There is so much genius in the body of Kurosawa’s work that the word "masterpiece" becomes a tautology – the films are that consistently rich in content and impeccable in execution. What superlatives are left, then, for Ran (Chaos) – a late (1985), large-scale work that encompasses four decades of filmmaking experience and the wisdom of a lifetime? It is two hours and forty minutes without a misstep; it creates a feeling of time suspended.

In Ran, Kurosawa uses the inspiration of Shakespeare’s Lear, the aged and weary king who divides his kingdom among his three daughters and is repaid in miseries for his own vanities. Kurosawa transmutes the daughters into sons and adds elements from Japanese history and legend. Lord Hidetora, as he divides his kingdom – retaining imperial privilege for himself – urges his sons to unity. One arrow is easily broken, he demonstrates, but three arrows together are strong. Saburo, the youngest son, breaks the bunch of three arrows; a promise of filial loyalty will not hold together a kingdom conceived in brutal warfare, he observes. Hidetora, furious, banishes him. The great irony of the tale, of course, is that Saburo, who tells the truth instead of dissembling to his father, is the one who loves him most, the only one not to betray him.

In that scene, the sons are each garbed in robes of a different color – yellow, red, blue. Those colors parallel the colors each son’s soldier’s carry into battle. Kurosawa’s scenes of cavalry and footsoldiers massing for battle are like cinematic ballet, screen pictures of arresting beauty that keep the complex storyline hypnotically clear.

A whole range of memorable characters are established in addition to Hidetora and his sons. Kyoami, the Fool (played by popular transvestite performer Shinnosuke Ikehata), in traditional fashion, uses the role of Fool to speak truths others dare not, as well as providing comic relief. In one line he captures the pervasive mood of the tragedy: "Man is born crying; when he has cried enough, he dies."
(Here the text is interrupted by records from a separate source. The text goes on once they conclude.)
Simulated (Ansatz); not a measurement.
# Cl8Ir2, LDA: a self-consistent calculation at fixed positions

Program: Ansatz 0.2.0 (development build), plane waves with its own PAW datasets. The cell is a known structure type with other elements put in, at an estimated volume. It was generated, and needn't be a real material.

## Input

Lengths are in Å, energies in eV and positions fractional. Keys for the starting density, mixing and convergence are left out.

Hidetora’s victims are everywhere, testaments to the lifetime of cruelty for which he now pays heavily. His daughter-in-law, Lady Sue, whose family was murdered and whose brother, Tsurmaru, was allowed to live only after gauging out his own eyes, has taken refuge in Buddhism. The other daughter-in-law, Lady Kaede(an intense performance by Mieko Harada), whose family was also wiped out, lives only for revenge and she will use her knife or her sex to achieve it. Her destiny is appallingly appropriate to her relentless stratagems for vengeance.

Kurosawa’s brilliant visual conceptions and firmly controlled palette are significantly enhanced by his use of sound – or, in one major battle scene, the absence of the sounds of the battle, the horrors of war somehow magnified by the silent screams and the unheard bullets, only the quietly mournful dissonance of Toru Takemitsu’s score to be heard. Castle gates close with resounding, hollow booms – shutting people out, shutting people in. A crescendo of cicadas. And the final anguished shriek of Tsurmaru’s solo flute more effectively gives voice to the great tragedy that has been played out than closing words might have done.